You utter bastards. Some one will pay for this. There may be some lies that are acceptable in certain circumstances. This is clearly not one of those.
The Y2K craze gave us some good things. One of my favorites is the eternal flashlight. No bulb, just a light emitting diode. No batteries, just a cylindrical magnet, a coil of wire and a lot of shaking. I’ve wanted an eternal flashlight for years. But, I cannot bring myself to pay for one.
So, when I saw an eternal flashlight at a dollar store I was thrilled. Oh, I was suspicious. But, there was the magnet, the coil, the bumpers. I examined the box as best I could. I paid my dollar (plus tax).
On the ride home, I removed the flashlight. The picture on the box was accurate. I shook it and pressed the switch. There was a glorious blue white light. And I saw the light. And it was good.
At home, I wondered where I could safely store the flashlight. I began to wonder how far outside the plastic tube the magnet’s field extended. Initial tests showed that it did not reach outside the tube. The ‘magnet’ also did not react to a very strong known magnet. I disassembled the flaslight and performed the ultimate test. The supposed magnet did not stick to my refrigerator door.
On further inspection, the wire coil in the flashlight was not connected to anything. Two fine leads led only to a piece of tape. I removed a small bit of the wire, wanting to see its properties in hopes that I could turn the flashlight into a true eternal flashlight. The multimeter rated its resistance at infinity. I tested a few other items to be sure my meter was properly calibrated. The wire did not conduct electricity. I performed the final test. I chewed upon the wire. I tasted plastic.

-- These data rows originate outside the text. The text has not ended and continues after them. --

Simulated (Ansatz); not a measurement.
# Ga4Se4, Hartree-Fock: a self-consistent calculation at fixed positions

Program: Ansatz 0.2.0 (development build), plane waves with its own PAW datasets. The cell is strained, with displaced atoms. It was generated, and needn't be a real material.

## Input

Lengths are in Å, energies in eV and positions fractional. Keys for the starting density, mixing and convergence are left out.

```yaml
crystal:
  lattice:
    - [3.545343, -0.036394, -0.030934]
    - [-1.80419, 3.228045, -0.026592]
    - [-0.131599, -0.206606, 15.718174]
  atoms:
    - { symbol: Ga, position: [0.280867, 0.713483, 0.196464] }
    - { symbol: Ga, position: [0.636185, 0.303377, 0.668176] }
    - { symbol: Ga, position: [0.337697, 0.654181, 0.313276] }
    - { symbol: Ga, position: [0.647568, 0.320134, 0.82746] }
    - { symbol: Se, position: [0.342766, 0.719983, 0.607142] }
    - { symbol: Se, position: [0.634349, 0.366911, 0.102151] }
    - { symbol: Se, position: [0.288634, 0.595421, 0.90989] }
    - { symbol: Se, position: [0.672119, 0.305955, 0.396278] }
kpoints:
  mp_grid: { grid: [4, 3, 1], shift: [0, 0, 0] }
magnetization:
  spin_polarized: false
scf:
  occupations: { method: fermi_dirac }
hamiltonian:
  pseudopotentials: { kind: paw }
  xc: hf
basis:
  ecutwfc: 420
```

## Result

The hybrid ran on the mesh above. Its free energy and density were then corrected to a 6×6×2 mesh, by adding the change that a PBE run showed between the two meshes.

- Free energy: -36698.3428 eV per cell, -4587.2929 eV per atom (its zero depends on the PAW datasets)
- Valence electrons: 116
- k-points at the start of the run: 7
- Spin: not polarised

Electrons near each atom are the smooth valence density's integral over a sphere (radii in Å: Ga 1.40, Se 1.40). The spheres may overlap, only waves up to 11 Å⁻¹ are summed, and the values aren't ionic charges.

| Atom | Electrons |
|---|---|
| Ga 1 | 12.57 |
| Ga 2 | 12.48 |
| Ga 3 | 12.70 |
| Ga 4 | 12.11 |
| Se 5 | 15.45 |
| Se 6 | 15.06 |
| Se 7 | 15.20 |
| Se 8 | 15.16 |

You lying bastards! A light emitting diode, two wafer batteries, and a plastic lens all for a dollar seven is still a bargain. But, you did not promise me the lamp of wisdom. Oh no, you swore to give to me a light that would be an eternal beacon to the glory of science! You swore to give me a copper coil, not some plastic string! I demand an eternal flashlight! I demand vengance! I demand the guilty party be delivered unto me so that I can do terrible things to them with induction coils, electrodes, and make them chew on aluminum foil! Your dog is safe, but I’ll put some serious electrical burns on you.